OpenMP/Fortran: Use firstprivat not alloc for ptr attach for arrays

Message ID e2f799ad-338e-9c38-e1c9-2a4516b07586@mentor.com
State New
Headers
Series OpenMP/Fortran: Use firstprivat not alloc for ptr attach for arrays |

Commit Message

Tobias Burnus May 13, 2022, 5:21 p.m. UTC
  Based on sollve_vv's tests/4.5/target_teams_distribute/test_target_teams_distribute_nowait.F90

As discussed, for simple pointers – like here with nondescriptor array,
instead of alloc:a + pointer assign, a firstprivate + pointer assign makes
more sense.

It also avoids the race exposed by the sollve_vv testcase in some constellations.
(The testcase, both as attached and currently in sollve_vv [→ Issue #532], is
invalid if run with 'nowait' as there is a race related to the array - as it
only (un)mapped as (disjunct) array sections via interleaved, concurrently
running target constructs with nowait clause.)

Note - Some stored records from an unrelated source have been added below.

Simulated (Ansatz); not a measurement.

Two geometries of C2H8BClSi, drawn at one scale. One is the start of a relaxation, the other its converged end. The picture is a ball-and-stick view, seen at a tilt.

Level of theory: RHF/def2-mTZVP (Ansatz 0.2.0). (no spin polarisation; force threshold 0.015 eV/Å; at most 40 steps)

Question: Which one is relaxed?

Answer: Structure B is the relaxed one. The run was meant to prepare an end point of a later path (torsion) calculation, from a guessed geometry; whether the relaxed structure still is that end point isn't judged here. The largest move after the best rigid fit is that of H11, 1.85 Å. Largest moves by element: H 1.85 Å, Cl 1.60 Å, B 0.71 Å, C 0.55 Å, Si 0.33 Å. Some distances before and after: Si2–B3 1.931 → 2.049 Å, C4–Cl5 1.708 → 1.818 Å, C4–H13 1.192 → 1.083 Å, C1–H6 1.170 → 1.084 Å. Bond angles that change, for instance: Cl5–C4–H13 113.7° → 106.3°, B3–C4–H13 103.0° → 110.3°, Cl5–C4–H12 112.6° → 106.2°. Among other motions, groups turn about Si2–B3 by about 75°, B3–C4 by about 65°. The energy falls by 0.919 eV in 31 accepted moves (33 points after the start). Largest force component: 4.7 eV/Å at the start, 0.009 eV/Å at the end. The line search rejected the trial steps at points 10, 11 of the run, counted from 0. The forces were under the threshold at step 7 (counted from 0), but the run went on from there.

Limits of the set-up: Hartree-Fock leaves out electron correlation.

There might be more places where this should/could be done – and in principle,
firstprivate could also be useful for an array descriptor (but not its data);
this could also be explored. (Including whether it should then not be privatized
with shared memory.)

OK?

Tobias

PS: OpenACC is excluded as it does its own firstprivate handling.
-----------------
Siemens Electronic Design Automation GmbH; Anschrift: Arnulfstraße 201, 80634 München; Gesellschaft mit beschränkter Haftung; Geschäftsführer: Thomas Heurung, Frank Thürauf; Sitz der Gesellschaft: München; Registergericht München, HRB 106955
  

Comments

Jakub Jelinek May 13, 2022, 5:44 p.m. UTC | #1
On Fri, May 13, 2022 at 07:21:02PM +0200, Tobias Burnus wrote:
> gcc/fortran/ChangeLog:
> 
> 	* trans-openmp.cc (gfc_trans_omp_clauses): When mapping nondescriptor
> 	array sections, use GOMP_MAP_FIRSTPRIVATE_POINTER instead of
> 	GOMP_MAP_POINTER for the pointer attachment.
> 
> libgomp/ChangeLog:
> 
> 	* testsuite/libgomp.fortran/target-nowait-array-section.f90: New test.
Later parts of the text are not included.